Definition of Graduated Income Tax
Income taxes are levied by governments on the income of citizens to raise money for government services and programs. Taxes can be regressive or graduated. Regressive taxes tax a smaller percentage of income from wealthier individuals while graduated taxes, also known as progressive taxes, increase as income increases. Graduated income taxes are found in a many countries, including the United States.

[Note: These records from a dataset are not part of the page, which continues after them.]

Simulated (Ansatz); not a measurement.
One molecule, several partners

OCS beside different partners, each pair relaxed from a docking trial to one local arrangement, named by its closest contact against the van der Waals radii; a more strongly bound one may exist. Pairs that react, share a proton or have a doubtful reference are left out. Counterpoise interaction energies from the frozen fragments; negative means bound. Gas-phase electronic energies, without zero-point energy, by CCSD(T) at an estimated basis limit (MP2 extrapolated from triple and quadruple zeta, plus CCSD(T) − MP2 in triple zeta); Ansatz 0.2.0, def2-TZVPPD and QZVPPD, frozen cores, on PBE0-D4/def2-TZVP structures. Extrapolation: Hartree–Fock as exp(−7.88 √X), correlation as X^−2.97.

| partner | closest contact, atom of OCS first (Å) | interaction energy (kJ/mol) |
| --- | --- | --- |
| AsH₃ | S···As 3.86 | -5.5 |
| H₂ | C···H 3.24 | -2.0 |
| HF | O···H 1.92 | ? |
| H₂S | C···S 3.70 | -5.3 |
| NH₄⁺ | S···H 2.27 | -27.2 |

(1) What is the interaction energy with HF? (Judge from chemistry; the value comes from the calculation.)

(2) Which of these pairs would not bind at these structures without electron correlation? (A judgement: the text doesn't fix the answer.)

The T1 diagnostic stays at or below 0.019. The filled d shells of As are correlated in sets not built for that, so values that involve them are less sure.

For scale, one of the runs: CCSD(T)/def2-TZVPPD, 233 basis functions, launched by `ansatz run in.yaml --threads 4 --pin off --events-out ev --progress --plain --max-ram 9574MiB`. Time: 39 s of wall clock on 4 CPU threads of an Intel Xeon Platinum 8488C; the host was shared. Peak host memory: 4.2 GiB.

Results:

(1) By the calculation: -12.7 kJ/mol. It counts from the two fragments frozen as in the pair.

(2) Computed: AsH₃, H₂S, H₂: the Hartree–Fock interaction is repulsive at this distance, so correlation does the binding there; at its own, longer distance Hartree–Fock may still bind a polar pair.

What is a Graduated Income Tax?
A graduated income tax is one that imposes a higher tax rate the higher your income. For example, the first $10,000 that you earn might be taxed at a rate of 5 percent, the next $15,000 at 15 percent and any income above $25,000 would be taxed at 30 percent. The tax rates only apply to the income in that category. For example, a person who makes $11,000 would not pay 15 percent on all of their income. Instead, they would pay 5 percent on the first $10,000 and 15 percent on the remaining $1,000 for a total tax bill of $650.
Reasons for a Graduated Tax
Graduated taxes are supported by those who believe that people with higher incomes should pay a larger proportion in taxes than those with smaller incomes. Proponents claim that a graduated tax is fair because those with larger incomes have a larger amount of discretionary spending than poorer individuals. For example, if it takes $20,000 to have a basic standard of living, a person who makes $21,000 only has $1,000 for discretionary spending while a person who makes $50,000 has $30,000 of discretionary spending.
Arguments Against Graduated Taxes
Those who are argue against graduated taxes claim that it unfairly penalizes those who earn more. Opponents claim that it decreases productivity because as a person s income rise, the percentage of their income that they get to take home decreases because the marginal tax rate increases.
History of the Graduated Income Tax in the U.S.
The graduated income tax in the United States started small. In 1913, the income tax was levied on couples who earned more than $4,000, the equivalent of more than $80,000 today, and the rate was only 7 percent. The maximum tax rate peaked at 100 percent very briefly when President Franklin Roosevelt issued an executive order that all income over $25,000 be taxed at a rate of 100 percent. This was quickly overturned by Congress but the tax rate did reach 94 percent at the end of World War II.
Current Graduated Income Tax in the United States
Though rates have decreased significantly since World War II, the United States still uses a graduated income tax. The 2012 federal income tax is broken up into six brackets: 10 percent, 15 percent, 25 percent, 28 percent, 33 percent and 35 percent. The top tax bracket of 35 percent applies to individuals and married couples who make more than $388,350.